Learning rate: 0.001 600, 6RIMs, top_k = 4, dropout = 0.2.
Here, https://github.com/anirudh9119/RIMs/blob/master/event_based/blocks_core.py#L47 change d_k = 32, d_v = 32 Here, https://github.com/anirudh9119/RIMs/blob/master/event_based/blocks_core.py#L49 change self.att_out = 400.
I ran it, and it did gave same results.
0.90234375, 0.7203525641025641, 0.3892227564102564.
I've not systematically studied what made the difference.
Also, note we did use the above configuration for most of our experiments. Only thing to be careful of
Though, I admit for the paper, we did not use any dropout for bouncing balls, and only recently we figured out that using dropout in the encoder hurt the results.
Hope that helps!
You may also be interested in: https://arxiv.org/abs/2006.16225. This work fixes a big issue in the current work. (exchangeability of different modules).

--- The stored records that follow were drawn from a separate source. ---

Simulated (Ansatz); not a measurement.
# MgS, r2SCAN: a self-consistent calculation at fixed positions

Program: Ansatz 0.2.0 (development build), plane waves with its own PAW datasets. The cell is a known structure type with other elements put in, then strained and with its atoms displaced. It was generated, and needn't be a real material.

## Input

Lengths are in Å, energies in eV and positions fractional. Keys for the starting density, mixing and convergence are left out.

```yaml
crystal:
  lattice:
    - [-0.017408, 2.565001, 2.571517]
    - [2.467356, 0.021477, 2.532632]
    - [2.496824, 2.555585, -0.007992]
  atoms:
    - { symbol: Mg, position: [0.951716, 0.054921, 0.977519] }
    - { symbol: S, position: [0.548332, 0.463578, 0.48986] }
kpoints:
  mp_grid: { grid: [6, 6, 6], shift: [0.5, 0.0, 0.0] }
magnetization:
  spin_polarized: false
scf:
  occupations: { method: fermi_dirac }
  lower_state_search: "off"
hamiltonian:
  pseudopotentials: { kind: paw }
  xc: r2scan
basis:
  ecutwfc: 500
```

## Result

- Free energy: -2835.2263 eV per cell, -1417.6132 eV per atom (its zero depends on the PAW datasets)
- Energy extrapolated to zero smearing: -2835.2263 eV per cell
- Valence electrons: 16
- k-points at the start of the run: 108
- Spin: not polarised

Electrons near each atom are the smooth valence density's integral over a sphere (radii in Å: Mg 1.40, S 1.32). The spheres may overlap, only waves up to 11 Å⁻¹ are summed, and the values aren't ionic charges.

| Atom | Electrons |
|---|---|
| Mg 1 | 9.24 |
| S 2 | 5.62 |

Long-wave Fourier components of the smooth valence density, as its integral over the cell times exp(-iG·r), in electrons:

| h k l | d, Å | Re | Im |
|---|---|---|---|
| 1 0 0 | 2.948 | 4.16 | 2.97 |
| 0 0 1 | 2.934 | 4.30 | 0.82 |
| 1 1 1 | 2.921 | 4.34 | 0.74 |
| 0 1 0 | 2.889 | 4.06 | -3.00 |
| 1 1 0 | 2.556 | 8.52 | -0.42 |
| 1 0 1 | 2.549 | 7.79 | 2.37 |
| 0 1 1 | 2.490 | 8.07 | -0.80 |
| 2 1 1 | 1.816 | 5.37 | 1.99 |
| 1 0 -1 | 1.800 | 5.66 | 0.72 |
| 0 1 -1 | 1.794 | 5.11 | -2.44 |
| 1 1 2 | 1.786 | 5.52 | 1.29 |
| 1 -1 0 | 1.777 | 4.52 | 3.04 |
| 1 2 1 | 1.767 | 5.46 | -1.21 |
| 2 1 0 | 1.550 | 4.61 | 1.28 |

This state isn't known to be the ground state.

It's very nice of you to give so many useful suggestions @anirudh9119 ! But still I cannot get a result close to that of the original paper after running the released codes with exact the setting you provide above. I am wandering that:
Thanks for your prompt reply!
It's very nice of you to give so many useful suggestions @anirudh9119 ! But still I cannot get a result close to that of the original paper after running the released codes with exact the setting you provide above
I apologize for wasting your time. It should have been something that works right in the first attempt.
Whether there's some discrepancy between your code and the released code?
I can check again, but it seems there's no discrepancy as of now.
Whether the expected validation accuracy of different resolutions are achieved with the same checkpoint or different checkpoints?
You should see: "Test Optim".
@ziyuwwang It's exactly the same as in the training script. Expected validation accuracy of different resolutions are according to different checkpoints (checkpoint is dependent on validation data for that resolution). We do this both for the proposed method as well as all the baselines (LSTM/RMC etc). The reason was: It's not obvious that best iid accuracy on the training distribution would result in best ood distribution, and hence we do model selection. Indeed we observed that it effected adversely the most for LSTMs. Let me know if this resolves your question. If not, I can see whats the discrepency.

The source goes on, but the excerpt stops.